We all know that karate is good as an overall system for self-defense, exercise and good mental and physical health. And, because of the various techniques and combinations of techniques, karate is a good tool to help with concentration. But, did you know that karate is a great way to meditate?
In general, karate, especially Shotokan karate, is a fast, hard martial arts form whose strategy focuses on quick, straight direct strikes. And, like most traditional martial arts, there are preset forms that incorporate techniques to simulate fighting situations. These preset moves are called katas. In Shotokan karate, there are twenty-six formal katas. As the student learns the katas; the need to think about the stances, twists, punches and kicks becomes part of his or her muscle memory. So, it is always essential to practice.
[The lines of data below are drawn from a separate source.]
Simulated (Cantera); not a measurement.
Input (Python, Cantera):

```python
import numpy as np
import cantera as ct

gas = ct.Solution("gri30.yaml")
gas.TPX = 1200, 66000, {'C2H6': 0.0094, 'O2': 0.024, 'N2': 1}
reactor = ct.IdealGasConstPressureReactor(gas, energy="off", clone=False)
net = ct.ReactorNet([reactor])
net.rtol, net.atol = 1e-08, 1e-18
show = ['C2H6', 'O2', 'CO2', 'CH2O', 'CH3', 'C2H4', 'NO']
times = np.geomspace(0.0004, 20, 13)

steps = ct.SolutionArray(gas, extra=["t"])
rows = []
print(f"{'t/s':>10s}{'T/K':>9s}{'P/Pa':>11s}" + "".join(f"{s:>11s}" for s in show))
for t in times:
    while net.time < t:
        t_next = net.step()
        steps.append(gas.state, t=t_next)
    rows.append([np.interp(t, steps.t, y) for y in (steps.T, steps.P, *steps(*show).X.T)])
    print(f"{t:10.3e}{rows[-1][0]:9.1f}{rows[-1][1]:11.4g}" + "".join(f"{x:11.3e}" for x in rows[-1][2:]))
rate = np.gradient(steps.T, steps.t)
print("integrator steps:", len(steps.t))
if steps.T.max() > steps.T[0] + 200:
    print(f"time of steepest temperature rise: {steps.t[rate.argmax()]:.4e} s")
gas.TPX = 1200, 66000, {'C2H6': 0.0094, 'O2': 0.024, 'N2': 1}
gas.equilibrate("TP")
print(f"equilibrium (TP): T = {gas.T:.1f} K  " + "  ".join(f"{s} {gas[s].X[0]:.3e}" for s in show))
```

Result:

In training, variations on the twenty-six katas helps the student open their mind to possibilities. This also helps the student understand possible applications of the kata or what’s called bunkai, But, what happens when you slow down the first five katas, known in the Shotokan sytle as Heian katas to a very slow and steady pace.
As in the book, Moving Zen, the martial spirit is that of quietness. Practicing a slow form of the katas can enhance that quietness. Slowing down the katas and focusing on precise breath control, muscle control and mind control can move the student into a form of moving meditation.
As in all meditation, the development of a quiet, restful mind is of primary importance. Without getting into discussion about energy flow, organ and meridian alignment, etc., we’ll just focus on the use of slow, flowing movements combined with steady breathing to use as a basis of using katas as a form of moving meditation – a means of relaxing both the body and mind.
Tai Chi and Qiqong, are two martial art forms that turned the martial movements into slow flowing movements, while incorporating breath control and the quieting of the mind and became a type meditation that students of all ages can do. Taking that same example, by slowing and smoothing the delivery of some of the punches and kicks found within the kata, we are able to apply some of the meditation principles found in Tai Chi and Qiqong.
To begin, stand in a natural stance, with your feet approximately should width a part. Let your arms hang loosely to your side. Now, inhale naturally and on the exhale, slowly move into the first move of your chosen kata, ending the exhale at the end of the movement. I would suggest starting with the Shotokan kata, Heian Shodan. If you study another style, there may be a beginner kata in your system that is similar. Try to work up to breaking each move into a natural four to eight-count movement; inhaling between movements and exhaling during the execution of the movement.
Initially, you may find that your focus is on executing the movement within the ten-count. We get so used to performing the kata fast, that it really becomes a challenge to slow it down and literally stretch it out to such a degree. As you work up to the four to eight-count, you may notice that your muscles are working a little harder, it takes a little more concentration to remain relaxed and you are inclined to hold your breath.
You may find that when you complete the kata, you will feel like you’ve had a full workout – sweat and all. It may take some time to work up to the ten-count between moves, so don’t push it too fast. You may have to start with a two or four-count between moves. Your goal is to relax your mind and your body. The mind is being relaxed initially by focusing on the slow, smooth movements of the modified kata and then on the breathing throughout the kata. The more natural it becomes, the more you will notice that your mind becomes clear and you’re totally in the moment.
Something else you may find, is that by practicing the kata slowly and more deliberately, when you return to performing the kata at full speed, your mind remains clear, the stances remain firm, body placement is correct and you have a different sense of confidence in your execution.
The beauty of combining kata and meditation is that there’s only an up-side. So, give it a try.